Crawford School of Public Policy | Arndt-Corden Department of Economics

Event details

ACDE Seminar

Date & time

Tuesday 29 September 2015
2.00pm–3.30pm

Venue

Coombs Seminar Room B, Coombs Building 9, Fellows Road, ANU

Speaker

Dr Jinjing Li, Senior Research Fellow, National Centre for Social and Economic Modelling, University of Canberra.

Contacts

Sarah Dong

It is often argued that the education system should provide each child with equal access to the basic education that includes primary and secondary education. The significant variation of secondary educational outcome across both spatial and socio-economic spectrum in Australia could therefore be seen as a major concern.

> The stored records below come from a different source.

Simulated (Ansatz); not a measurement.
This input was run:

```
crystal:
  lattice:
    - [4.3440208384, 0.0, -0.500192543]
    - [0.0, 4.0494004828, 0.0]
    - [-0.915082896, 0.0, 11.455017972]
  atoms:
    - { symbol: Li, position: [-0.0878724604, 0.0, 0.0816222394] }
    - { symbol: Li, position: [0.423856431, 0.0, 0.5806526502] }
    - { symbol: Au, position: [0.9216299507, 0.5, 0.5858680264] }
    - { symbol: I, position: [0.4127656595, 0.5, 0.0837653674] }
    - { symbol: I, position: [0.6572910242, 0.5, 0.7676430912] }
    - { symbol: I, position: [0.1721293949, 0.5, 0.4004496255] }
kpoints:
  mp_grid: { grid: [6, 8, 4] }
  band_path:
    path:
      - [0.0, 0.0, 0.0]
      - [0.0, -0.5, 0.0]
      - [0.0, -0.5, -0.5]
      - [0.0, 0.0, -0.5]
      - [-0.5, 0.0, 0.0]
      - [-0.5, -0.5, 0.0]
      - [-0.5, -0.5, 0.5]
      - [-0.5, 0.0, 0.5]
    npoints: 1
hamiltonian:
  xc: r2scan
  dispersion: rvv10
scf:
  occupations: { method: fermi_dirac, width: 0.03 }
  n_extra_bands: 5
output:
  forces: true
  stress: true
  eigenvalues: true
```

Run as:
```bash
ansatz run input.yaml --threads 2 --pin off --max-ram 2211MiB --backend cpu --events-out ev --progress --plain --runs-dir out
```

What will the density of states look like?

This paper aims to decompose the educational outcome at the regional level and understand the variations of the outcome and the driving factors via a structural education production function. The common approach of estimating production function can be difficult to interpret when there is more than one output measure. Nevertheless, a single measure of educational outcome, is often insufficient in reflecting the actual educational achievement of the students or the level of education provision given by the school system.

In this paper, we propose to decompose the multiple educational outcome indicators into three latent measures which are correlated with socio-economic factors, school setup factors and efficiency factors. We jointly estimate the education production process of six different output measures while maintaining the consistencies across different measures. Our result suggests all three factors play important roles in explaining the variations of school based education outcomes, while the social economic factors dominates the societal outcome measures such as tertiary education enrolment rate. The research also reveals the significant differences of the education system efficiencies across regions where some remote areas suffer from both poor education infrastructure and low system efficiencies. The paper also highlights the policy areas where changes can effectively progress the education outcome.